Friday, March 8, 2013

Rules & Rituals



I'm not a big rules person. Oh, I believe in the Golden Rule and all that other good stuff I learned and have been (trying to) faithfully practice since Kindergarten. But when it comes to writing and life, there is no one size fits all rule book. So my advice to clients and students: forget every rule all those well meaning teachers, friends and self-help articles gave you.

Here's a sampling of some of my favorite iron-clad concepts that I've buried in wisdom's backyard: you have to write every day; never read anything while you're immersed in a project; read every single thing you can put your eyes on, only write what you know; never write from the opposite gender's p.o.v; never write in the present tense; set the scene with explicit physical descriptions; limit physical descriptions; never use adverbs!

The rules are endless. And some make sense for some people some of the time. But none of them work for everyone all the time. And since most of my clients and students are folks who have little writing experience, haven't written in a quite some time or are battling artistic blocks, handing them a list of restrictive rules seems counter-intuitive. What I try to do instead is provide prompts and offer suggestions. I encourage people to try different approaches. Play, experiment, see what fits, what works for you.

While I eschew rules, I am a believer in rituals. Not that there's a rule about it, of course, but I find developing rituals--and for me I often change them to ensure their freshness and effectiveness--help me fall into a positive, creative groove.

When I'm in a writing funk ( yeah even coaches and teachers get stuck), I will fall back on some of the practices I embraced years ago following Julia Cameron's principles in "The Artist's Way." The biggest among them: the dreaded "Morning Pages." When I first started that program, I found it difficult--no--excruciating to have to scribble three long hand stream-of-consciousness pages every single morning. For one thing--despite a checkered radio career that included hosting not one, but two morning drive shows, I am not, by nature, a morning kind of gal. I also found that rather than producing anything resembling Virginia Woolf's famed style, the pages had an early laundry list quality with a disgruntled overtone.

But after a week or so, I got into a groove and the writing started to contain glimmers of meaning and inspiration. Not that I follow this practice religiously. I go through journal writing jags; and when I do it it's usually at night. That works for me. If you're like some of my students who just can't cope with morning pages in the morning, try them at night. See if that works.

Music is also a big part of my writing process. I usually have the radio or a CD on while I'm writing. And often before I start, I'll listen to a particular song. The song often changes depending on the project. For a while, I'd listen to the entire disc I of Van Morrison's "Hymns to the Silence" before even tackling a single word. Somehow this musical meditation lured me into the characters' interior lives. It was a little time consuming, and it may have been a subconscious stall tactic. But for a time, it worked, so I indulged myself.
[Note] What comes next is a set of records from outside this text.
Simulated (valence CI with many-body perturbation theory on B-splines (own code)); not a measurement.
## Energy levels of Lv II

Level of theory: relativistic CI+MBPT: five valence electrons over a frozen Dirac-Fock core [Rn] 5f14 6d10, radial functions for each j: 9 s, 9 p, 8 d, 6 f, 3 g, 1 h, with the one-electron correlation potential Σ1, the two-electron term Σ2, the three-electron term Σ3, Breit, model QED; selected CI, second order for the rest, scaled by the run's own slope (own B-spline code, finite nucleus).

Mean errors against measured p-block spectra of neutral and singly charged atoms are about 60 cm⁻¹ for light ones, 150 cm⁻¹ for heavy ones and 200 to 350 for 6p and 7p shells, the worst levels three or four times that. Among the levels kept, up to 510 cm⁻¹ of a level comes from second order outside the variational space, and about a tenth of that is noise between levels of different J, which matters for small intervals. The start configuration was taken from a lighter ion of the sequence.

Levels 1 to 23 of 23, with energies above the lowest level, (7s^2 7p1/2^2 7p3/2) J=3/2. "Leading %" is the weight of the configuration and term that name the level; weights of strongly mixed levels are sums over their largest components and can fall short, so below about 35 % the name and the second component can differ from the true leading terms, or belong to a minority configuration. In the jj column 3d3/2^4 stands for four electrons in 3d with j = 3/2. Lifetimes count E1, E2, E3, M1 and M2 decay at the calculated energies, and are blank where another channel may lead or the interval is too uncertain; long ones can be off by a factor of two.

I've experimented with when and where I write, too. I wrote most of the first draft of my first novel at Starbucks in long hand. Much of the second one, too. I always write my first drafts in long hand. And since I need a Rosetta Stone to transcribe my own handwriting, I am motivated to hit the computer for the first re-write immediately if not sooner.

I've had clients who need to wear a particular sweater, write at a certain time of day, eat the same breakfast, go for a swim or walk before or after writing, surround themselves with good luck talismans, read a bible passage, open a fortune cookie. Hey, I'm from the whatever works school.

Just remember as a rule, there are no rules when it comes to rituals.